The problem is that extract_draws is a relatively expensive call for simply identifying the names of the parameters. The problem, as seen in the source code, is that parsing out the dpars appears to be tightly intertwined in the extract_draws function used for the fitted method.

Emphasis on relatively expensive:

> start_time <- Sys.time()
> names(brms:::extract_draws(fit2)$dpars)
[1] "mu1"    "sigma1" "mu2"    "theta" 
> end_time <- Sys.time()
> end_time - start_time
Time difference of 0.117537 secs
mjskay commented 6 years ago

I think this might sort of work (and uses an exported function from brms):

> names(brms::parse_bf(fit1$formula)$dpars)
[1] "mu"

And:

> names(brms::parse_bf(fit2$formula)$dpars)
[1] "mu2" "mu1"

Because these work:

fitted(fit2, dpar = "mu1")
fitted(fit2, dpar = "mu2")

But these (which are in the results of the extract_draws call) do not:

> fitted(fit2, dpar = "sigma1")
Error: Distributional parameter 'sigma1' was not predicted.
> fitted(fit2, dpar = "theta")
Error: Distributional parameter 'theta' was not predicted.

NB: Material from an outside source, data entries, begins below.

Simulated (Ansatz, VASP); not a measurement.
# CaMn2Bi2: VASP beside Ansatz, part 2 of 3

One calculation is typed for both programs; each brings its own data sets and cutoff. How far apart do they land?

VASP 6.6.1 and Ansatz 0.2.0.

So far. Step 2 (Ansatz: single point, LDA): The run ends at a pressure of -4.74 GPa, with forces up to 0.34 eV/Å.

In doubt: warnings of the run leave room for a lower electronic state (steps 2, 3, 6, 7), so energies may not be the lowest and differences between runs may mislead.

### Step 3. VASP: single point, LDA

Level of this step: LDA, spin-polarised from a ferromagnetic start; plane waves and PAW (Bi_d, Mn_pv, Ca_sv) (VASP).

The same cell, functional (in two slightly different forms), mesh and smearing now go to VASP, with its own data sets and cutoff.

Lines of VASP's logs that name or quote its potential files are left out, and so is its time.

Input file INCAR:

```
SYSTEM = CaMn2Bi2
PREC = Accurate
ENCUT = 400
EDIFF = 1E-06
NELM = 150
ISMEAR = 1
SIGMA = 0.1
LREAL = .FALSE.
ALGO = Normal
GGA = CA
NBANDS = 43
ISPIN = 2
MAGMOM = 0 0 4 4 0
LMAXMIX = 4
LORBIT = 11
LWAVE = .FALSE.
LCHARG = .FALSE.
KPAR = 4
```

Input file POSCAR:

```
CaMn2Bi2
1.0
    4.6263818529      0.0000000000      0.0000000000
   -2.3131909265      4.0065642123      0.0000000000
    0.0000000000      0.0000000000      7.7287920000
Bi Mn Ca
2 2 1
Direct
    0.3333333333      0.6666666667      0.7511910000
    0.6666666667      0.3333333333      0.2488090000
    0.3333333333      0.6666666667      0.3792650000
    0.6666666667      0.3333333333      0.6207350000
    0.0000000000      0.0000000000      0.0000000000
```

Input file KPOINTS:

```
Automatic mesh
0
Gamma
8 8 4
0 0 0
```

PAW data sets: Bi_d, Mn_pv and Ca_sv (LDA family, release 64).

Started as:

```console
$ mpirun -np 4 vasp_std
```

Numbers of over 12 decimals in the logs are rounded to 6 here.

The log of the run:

Only problem is that this does not work:

> fitted(fit1, dpar = "mu")
Error: Distributional parameter 'mu' was not predicted.

But I'm pretty sure we can just treat mu as implying dpar = NULL, because this does work:

fitted(fit1, dpar = NULL)

When I have time (possibly Thursday) I am going to try to write this up into a coherent issue to open on the brms repo. I think that should help us clear things up.

tmastny commented 6 years ago

Good find! The discrepancy between the "valid distributional parameters" given by the error message and what values work with the fitted method is confusing.

mjskay commented 6 years ago

I added a short term (hackish) fix for this based on brms::parse_bf, and opened an issue on brms (paul-buerkner/brms#318) so that we can come up with a long term solution to do this correctly.

I'll leave this issue open until there is a long term fix. In the mean time, let me know if you come across anything the short term fix does not work for.

mjskay commented 6 years ago

Looks like brms::parse_bf is the canonical approach (but without the current hack of removing mu, which is no longer necessary in recent versions of brms).

However, probably extracting these automatically by default (having default auxpars = TRUE) is the wrong approach. Instead, I think it makes sense to have the default be not to include the auxpars (auxpars = FALSE), and allow the user to either attempt to extract them all automatically (by setting auxpars = TRUE) or to specify them manually (by passing names or a named list to auxpars).

paul-buerkner commented 6 years ago

I think that sounds reasonable. Just one more thought. I believe the name auxpar orginated from an earlier version of brms and has later been renamed to dpars by me. The question is whether it might make sense to also rename it in tidybayes?

mjskay commented 6 years ago

Good question. That probably makes sense --- the only other package I am aware of that might need something like this currently is rethinking, whose link function can provide multiple link-level predictions depending on the model. However, the link function in that package doesn't give a name to these, so I see no reason not to defer to brms to choose terminology :).

So TODO:

mjskay commented 6 years ago

Sidebar: I'm changing this to dpar (no s) instead of dpars for consistency with brms.